Re: [git pull] core, x86: make LIST_POISON less deadly
From: Avi Kivity
Date: Mon Jul 14 2008 - 11:53:46 EST
Ingo Molnar wrote:
* Linus Torvalds <torvalds@xxxxxxxxxxxxxxxxxxxx> wrote:
On Mon, 14 Jul 2008, Ingo Molnar wrote:
+config ILLEGAL_POINTER_VALUE
+ hex
+ default 0 if X86_32
+ default 0xffffc10000000000 if X86_64
This looks like a singularly bad pointer value on x86-64.

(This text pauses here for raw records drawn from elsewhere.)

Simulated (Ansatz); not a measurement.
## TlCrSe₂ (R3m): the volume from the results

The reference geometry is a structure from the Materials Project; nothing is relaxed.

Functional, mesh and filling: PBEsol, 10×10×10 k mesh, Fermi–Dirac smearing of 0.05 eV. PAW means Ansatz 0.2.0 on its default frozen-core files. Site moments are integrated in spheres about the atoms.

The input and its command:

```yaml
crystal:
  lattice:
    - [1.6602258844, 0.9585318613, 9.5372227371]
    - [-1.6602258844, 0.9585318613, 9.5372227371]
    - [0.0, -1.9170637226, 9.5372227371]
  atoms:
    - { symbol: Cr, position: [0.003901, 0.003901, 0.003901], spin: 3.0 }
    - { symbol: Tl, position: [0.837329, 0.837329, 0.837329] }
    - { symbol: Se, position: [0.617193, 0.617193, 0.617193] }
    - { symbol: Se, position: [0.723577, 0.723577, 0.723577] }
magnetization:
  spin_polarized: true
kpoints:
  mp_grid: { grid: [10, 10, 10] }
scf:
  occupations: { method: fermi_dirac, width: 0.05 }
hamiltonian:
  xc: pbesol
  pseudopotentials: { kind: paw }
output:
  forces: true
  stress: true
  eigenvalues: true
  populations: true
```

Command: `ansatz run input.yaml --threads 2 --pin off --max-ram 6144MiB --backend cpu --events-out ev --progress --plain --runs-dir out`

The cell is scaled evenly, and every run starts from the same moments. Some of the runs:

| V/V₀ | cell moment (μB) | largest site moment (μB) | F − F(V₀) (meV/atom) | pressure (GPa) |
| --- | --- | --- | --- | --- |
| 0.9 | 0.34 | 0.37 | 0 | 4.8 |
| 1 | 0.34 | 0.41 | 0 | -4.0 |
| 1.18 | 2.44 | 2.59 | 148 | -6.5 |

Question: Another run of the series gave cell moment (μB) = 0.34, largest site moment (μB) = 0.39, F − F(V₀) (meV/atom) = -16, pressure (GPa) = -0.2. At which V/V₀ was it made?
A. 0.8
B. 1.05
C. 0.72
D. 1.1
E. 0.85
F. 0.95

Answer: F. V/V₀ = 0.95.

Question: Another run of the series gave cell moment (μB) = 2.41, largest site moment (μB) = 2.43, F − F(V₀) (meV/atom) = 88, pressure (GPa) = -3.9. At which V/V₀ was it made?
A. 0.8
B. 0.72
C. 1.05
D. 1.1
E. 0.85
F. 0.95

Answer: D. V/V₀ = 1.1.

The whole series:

Why not pick something that is *guaranteed* to fault? The above looks
like any future setup that supports 41 bits of addressing and has
extended the page tables (yes, it will happen eventually) will find
that to be a perfectly valid address?
It's also visually confusing, since it's visually very close to a real
kernel pointer too.
Grr.
Why not use something sane like 0xdead000000000000, which has the high
bit set but very fundamentally isn't a valid pointer, and never will
be? And which is a *lot* more visually obvious too!
initially i suggested that too - but such addresses raise a #GP instead
of a page fault so their decoding is a bit harder.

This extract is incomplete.